Re: List of SSDs

[Date Prev][Date Next][Thread Prev][Thread Next][Date Index][Thread Index]

 



> On 25 Feb 2016, at 22:41, Shinobu Kinjo <skinjo@xxxxxxxxxx> wrote:
> 
>> Just beware of HBA compatibility, even in passthrough mode some crappy firmwares can try and be smart about what you can do (LSI-Avago, I'm looking your way for crippling TRIM, seriously WTH).
> 
> This is very good to know.
> Can anybody elaborate on this a bit more?
> 

To some degree, it's been a while since I investigated this.
For TRIM/discard to work, you need to have
1) working TRIM/discard command on the drive
2) the scsi/libata layer (?) somehow detect how many blocks can be discarded at once and what the block size is etc.
those properties are found in /sys/block/xxx/queue/discard_*

3) filesystem that supports discard (and it looks at those discard_* properties to determine when/what to discard).
4) there are also flags (hdparm -I shows them) what happens after trim - either the data is zeroed or random data is returned (it is possible to TRIM a sector and then read the original data - it doesn't actually need to erase anything, it simply marks that sector as unused in bitmap and GC does it's magic when it feels like it, if ever)

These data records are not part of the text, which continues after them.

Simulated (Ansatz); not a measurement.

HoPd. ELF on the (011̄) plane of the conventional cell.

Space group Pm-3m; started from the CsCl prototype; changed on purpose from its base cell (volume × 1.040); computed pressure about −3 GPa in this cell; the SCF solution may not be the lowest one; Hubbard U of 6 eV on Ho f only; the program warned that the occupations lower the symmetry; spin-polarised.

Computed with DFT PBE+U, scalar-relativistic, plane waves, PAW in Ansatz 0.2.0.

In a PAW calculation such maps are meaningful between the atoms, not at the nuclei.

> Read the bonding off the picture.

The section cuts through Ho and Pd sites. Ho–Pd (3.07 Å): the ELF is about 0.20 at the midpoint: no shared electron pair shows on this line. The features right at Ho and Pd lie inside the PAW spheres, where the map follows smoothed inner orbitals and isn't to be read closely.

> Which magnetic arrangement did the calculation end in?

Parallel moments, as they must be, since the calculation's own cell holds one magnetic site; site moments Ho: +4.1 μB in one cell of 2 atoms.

RAID controllers need to have some degree of control over this, because they need to be able to compare the drive contents when scrubbing (the same probably somehow applies to mdraid) either by maintaining some bitmap of used blocks or by trusting the drives to be deterministic. If you discard a sector on a HW RAID, both drives need to start returning the same data or scrubbing will fail. Some drives guarantee that and some don't.
You either have DRAT - Deterministic Read After Trim (but this only guarantees that data don't change, but they can be random)
or you have DZAT - Deterministic read Zero After Trim (subsequent reads only return NULLs)
or you can have none of the above (whcih is no big deal, except for RAID).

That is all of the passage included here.